Topic 3: Establishing Base Practices and Guidelines
I needed to do something a little different with regard to adding media and information to my genealogy software since I decided to do a separate “research” database (in Family Tree Maker) and a “sourced” database (in Roots Magic). And I still need to get a grip on the somewhat willy-nilly approach I’ve been using since finding so much information available online.
I still want to use OneNote in tandem with my genealogy software. I know some of the things I am doing in OneNote can be done in my software but the software has its drawbacks. One, I can’t spread everything out to view at once, I have to open each document separately. When I put screen clippings into OneNote, it helps to be able to “view” it all at once. Two, I don’t like either Roots Magic or Family Tree Maker’s timelines. They don’t suit my purposes as I like to make notes of conflicting or missing information right on the timeline. It then becomes the pre-research plan. Later, I can copy and paste research notes from OneNote into my software if I decide I want that information in my genealogy database. The trick is to remember to date everything so I know whether or not the software has the latest notes.
I was playing around in Scapple (mind mapping software from the creators of Scrivener) and made myself a chart back in July 2014 to illustrate (for my own purposes) how I should be working with the documents I already have. They need to be scanned, the information extracted and added to my genealogy databases. New source documents are coming in as well so they need to be dealt with.

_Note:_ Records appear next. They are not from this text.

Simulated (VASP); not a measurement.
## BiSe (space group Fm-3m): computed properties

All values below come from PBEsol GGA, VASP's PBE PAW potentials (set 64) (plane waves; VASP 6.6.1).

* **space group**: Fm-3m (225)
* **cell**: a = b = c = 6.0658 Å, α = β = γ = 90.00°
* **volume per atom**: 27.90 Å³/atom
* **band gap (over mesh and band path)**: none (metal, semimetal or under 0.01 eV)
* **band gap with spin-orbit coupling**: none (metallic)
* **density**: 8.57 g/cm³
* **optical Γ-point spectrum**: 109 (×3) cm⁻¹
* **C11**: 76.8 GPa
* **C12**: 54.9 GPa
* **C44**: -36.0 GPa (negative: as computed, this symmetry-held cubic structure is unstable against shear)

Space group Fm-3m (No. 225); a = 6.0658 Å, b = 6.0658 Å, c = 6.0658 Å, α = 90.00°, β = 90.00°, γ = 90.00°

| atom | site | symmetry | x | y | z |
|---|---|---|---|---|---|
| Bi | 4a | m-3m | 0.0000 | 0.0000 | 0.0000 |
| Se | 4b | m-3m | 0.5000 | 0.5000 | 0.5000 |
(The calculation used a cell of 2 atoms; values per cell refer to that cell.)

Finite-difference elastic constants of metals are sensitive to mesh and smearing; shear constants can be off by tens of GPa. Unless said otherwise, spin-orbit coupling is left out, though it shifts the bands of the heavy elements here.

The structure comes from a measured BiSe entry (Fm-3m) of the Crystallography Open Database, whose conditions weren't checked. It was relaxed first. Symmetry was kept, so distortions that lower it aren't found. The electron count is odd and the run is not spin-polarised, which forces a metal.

Obviously all the steps aren’t necessary for every document but I wanted a checklist of sorts to be sure that things get added to OneNote and timelines. You’ll notice that the last steps include putting the information in genealogy software. All of this is subject to change because I tweak things as I go.
Some things I still need to decide on:
1. I want to set aside 2 days per week to work on family history. I need to pick 2 days and stick to my plan otherwise I get wrapped up in quilting for days and weeks on end and don’t get back to family history research. (Case in point is this post. I had to drag myself away from my quilting software where I have spent the last 3 days drawing an applique quilt border.) I am thinking Tuesday and Wednesday because those are the 2 days the local family history center is opened. I can only get there every other week but at least I know it would be open if I decided to go and do some research on my designated genealogy days.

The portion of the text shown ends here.